Friday, May 04, 2007

Interesting Number

There's a lot of buzz on the Internet about this number:

09F9:1102:9D74:E35B:D841:56C5:6356:88C0

One guy said it's an IPv6 address on his network. Another guy used it as an encryption key in a short little program he published on Slashdot. Someone else pointed out that if anyone attempted to decrypt his program they might be in violation of the DMCA. (There's a lot of vitriol aimed at the DMCA and DRM and AACS and the RIAA and MPAA on the Slashdot site -- something about these things being anti-consumer.) There is an amazing number of references to this number in various forms all over the Internet.

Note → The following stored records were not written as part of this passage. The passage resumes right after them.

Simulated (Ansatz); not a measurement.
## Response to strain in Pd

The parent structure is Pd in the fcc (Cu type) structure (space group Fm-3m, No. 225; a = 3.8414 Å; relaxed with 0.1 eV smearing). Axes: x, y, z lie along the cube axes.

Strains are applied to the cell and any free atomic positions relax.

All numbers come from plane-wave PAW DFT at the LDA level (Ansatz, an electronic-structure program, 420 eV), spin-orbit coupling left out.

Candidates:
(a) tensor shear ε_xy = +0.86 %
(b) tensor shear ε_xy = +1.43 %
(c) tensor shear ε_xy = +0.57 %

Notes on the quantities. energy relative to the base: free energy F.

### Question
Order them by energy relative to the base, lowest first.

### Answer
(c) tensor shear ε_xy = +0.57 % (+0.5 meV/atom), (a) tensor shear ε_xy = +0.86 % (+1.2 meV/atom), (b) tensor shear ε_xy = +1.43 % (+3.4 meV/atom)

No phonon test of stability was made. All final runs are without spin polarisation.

I find it all rather interesting.

1 comment:

Kent West said...

This post actually made sense at the time. My memory is hazy now, but it had something to do with a decryption key, and some legal gymnastics that basically said this particular number was copyrighted or otherwise "owned" by someone as part of a decryption key, and thus could not be published without running afoul of ill-crafted laws like the Digital Millennium Copyright Act (DMCA) of 1998.

Of course, the notion of making it illegal to publish a number struck many persons, myself included, as ridiculous. What's next? Copyrighting the number One, so that you can sue the local highschool football fans for yelling, "We're Number 1!" at their pep rallies?

Pfft. Foolishness. Government run amuck.